Blue Thermal (ブルーサーマル; Burū Sāmaru) {Japanese Film Festival} – Film Review

I’ve always been fascinated with flight. So, upon hearing about Blue Thermal (ブルーサーマル; Burū Sāmaru), I leaped at the opportunity to see this wonderful anime film about aviation.

Playing exclusively in Australia at the 2022 Japanese Film Festival, and directed by Masaki Tachibana, Blue Thermal follows Tamaki Tsuru (Mayu Hotta), a young college freshman that wants a normal life, to make friends, and to get a boyfriend. After an accident occurs, Tamaki ends up joining an aviation club and suddenly finds herself in the world of competitive gliding. With the assistant of her peers, mentor Jun Kuramochi (Nobunaga Shimazaki) and fellow club member and her senior Daisuke Sorachi (Junya Enoki), we witness Tamaki discovering her newfound love for flying.

I found Blue Thermal to be very refreshing. I adored how the film was more a coming-of-age story about a talented young woman finding her place in the world and in college life, with the air of being part of a sports club. I also thoroughly enjoyed the humour in the film, and myself, as well as the audience were cackling during certain parts of the screening. Usually, when it comes to humour, I am quite hard to please, but I found Blue Thermal to be hilariously endearing.

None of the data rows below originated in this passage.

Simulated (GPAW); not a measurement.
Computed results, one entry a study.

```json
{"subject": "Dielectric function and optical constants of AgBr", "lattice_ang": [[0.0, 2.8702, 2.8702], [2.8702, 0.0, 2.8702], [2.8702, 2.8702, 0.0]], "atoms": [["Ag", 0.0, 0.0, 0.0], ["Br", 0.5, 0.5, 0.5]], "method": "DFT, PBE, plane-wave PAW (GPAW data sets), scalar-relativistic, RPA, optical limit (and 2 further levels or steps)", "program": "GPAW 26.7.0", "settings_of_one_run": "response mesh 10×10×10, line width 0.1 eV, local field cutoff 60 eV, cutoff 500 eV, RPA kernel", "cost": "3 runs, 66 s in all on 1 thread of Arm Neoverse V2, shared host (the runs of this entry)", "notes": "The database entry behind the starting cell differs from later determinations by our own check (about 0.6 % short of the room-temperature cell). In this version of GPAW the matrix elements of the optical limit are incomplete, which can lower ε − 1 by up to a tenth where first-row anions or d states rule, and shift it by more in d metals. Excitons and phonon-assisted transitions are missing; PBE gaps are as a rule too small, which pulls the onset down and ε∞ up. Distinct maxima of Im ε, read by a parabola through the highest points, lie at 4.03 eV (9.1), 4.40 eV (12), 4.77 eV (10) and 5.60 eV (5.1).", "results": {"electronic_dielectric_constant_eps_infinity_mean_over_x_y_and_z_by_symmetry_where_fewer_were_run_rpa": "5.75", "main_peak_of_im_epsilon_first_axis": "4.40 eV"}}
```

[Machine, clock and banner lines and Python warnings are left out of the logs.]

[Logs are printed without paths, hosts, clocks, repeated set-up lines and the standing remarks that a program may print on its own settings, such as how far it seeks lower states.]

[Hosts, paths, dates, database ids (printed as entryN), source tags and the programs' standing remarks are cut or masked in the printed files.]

Granted, while I do find flight fascinating, I never thought of the idea of joining a gliding club, but it was honestly something I didn’t know existed, and so, I found the activities and competitions that Tamaki and the club go through to be fascinating.

Even the way the film displays flight, with gorgeous visuals filled with beauty and open space, you really feel like you’re right up there in the sky with Tamaki and Jun. I mean, I’m certain the college Tamaki goes to is a rich one, as I haven’t heard of a college having a flight club here in Australia (please let me know if you have). So, at the same time, I was extremely envious of and enamoured by these characters, as this is something I would have loved an opportunity to have had.

Voice acting wise, I cannot fault Blue Thermal. There is so much emotion and passion in Blue Thermal, the vibe and feel is quite like a sports documentary, except it’s completely animated and fictional. I understand the film is based on a manga written by Kana Ozawa, but the manga has not been translated into English, and so regarding it’s ending, I’m not sure if it’s similar or if the film went off in its own direction. However, from what I experienced on-screen, I felt the little pockets of romance flowed quite smoothly with the plot, that is until its ending, where the film takes a turn and left me feeling a bit surprised, a little rushed, and somewhat dissatisfied.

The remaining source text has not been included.